Networking existing combat aircraft could become easier following demonstration of the ability to send Internet Protocol (IP)-based data via the Link 16 terminals now used in thousands of platforms.

The US Air Force, with BAE Systems and SRA International, has test-flown a new IP-based waveform, dubbed Fast Access Secure Transfer (FAST), that allows low-latency, high-throughput data, such as urgent target video, to be transmitted via narrowband Link 16. “We are looking at the retrofit of 3,000-4,000 existing Link 16 terminals so that they can become nodes in an IP-based network,” says BAE’s FAST programme director Jeffrey Adams. The terminal must be modified, but the existing cabling and antenna can be retained.

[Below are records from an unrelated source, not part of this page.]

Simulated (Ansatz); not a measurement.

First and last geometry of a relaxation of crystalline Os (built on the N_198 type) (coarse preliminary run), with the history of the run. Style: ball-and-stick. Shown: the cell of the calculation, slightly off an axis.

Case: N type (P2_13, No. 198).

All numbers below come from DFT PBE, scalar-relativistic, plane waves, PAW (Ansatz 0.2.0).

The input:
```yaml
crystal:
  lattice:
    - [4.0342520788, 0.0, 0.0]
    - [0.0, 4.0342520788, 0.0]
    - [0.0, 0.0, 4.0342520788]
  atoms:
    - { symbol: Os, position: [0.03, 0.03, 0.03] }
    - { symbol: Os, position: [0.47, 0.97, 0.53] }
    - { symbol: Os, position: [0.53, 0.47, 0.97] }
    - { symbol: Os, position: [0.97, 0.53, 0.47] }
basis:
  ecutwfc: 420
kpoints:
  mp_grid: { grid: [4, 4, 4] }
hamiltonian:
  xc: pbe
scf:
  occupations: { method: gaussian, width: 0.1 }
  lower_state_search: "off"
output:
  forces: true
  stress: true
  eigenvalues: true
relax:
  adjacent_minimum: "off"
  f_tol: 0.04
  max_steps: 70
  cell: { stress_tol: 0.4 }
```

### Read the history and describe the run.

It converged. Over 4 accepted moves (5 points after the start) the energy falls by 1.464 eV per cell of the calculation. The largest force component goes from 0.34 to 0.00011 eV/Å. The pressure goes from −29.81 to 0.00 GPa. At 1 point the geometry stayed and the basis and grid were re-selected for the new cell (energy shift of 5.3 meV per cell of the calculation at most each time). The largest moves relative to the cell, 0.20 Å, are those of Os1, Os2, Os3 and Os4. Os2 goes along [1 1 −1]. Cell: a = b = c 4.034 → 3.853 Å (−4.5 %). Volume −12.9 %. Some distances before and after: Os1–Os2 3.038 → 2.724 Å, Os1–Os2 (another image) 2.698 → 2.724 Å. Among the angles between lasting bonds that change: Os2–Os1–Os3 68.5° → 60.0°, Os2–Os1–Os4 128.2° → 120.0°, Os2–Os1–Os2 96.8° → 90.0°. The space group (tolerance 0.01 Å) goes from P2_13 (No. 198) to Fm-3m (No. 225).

Following the 29 March demonstration involving the Fighter Data Link unique to USAF Boeing F-15s, FAST will be expanded to the Multifunctional Information Distribution System (MIDS) low-volume terminal fitted to a wide range of platforms. Adams expects the waveform to be ready for deployment by the service by late 2008 or early 2009.

For forward-fit applications, a Joint Tactical Radio System (JTRS)-compliant version of the MIDS terminal is under development. BAE/Rockwell Collins joint venture Data Link Solutions and Viasat have just received contracts to add an IP-based wideband waveform, the Tactical Targeting Networking Technology, to MIDS JTRS.

In a related development, a high-speed version of the widely used 1553B avionics databus able to carry broadband data, including video, over existing aircraft wiring has been adopted as a new military standard, clearing the way for its use in upgrade programmes.

Developed by Canadian company Edgewater Computer Systems, Extended 1553 (E1553) increases databus capacity from 1Mb/s to 200Mb/s by sending data along existing wiring at a higher frequency. The USAF is modifying a Lockheed Martin F-16 to demonstrate full integration of the E1553 interface into avionics line-replaceable units (LRU).

“Rewiring a fighter can cost $2 million and take a year. E1553 allows the incremental upgrade of only those LRUs that need it,” says Edgewater chief executive Duane Anderson.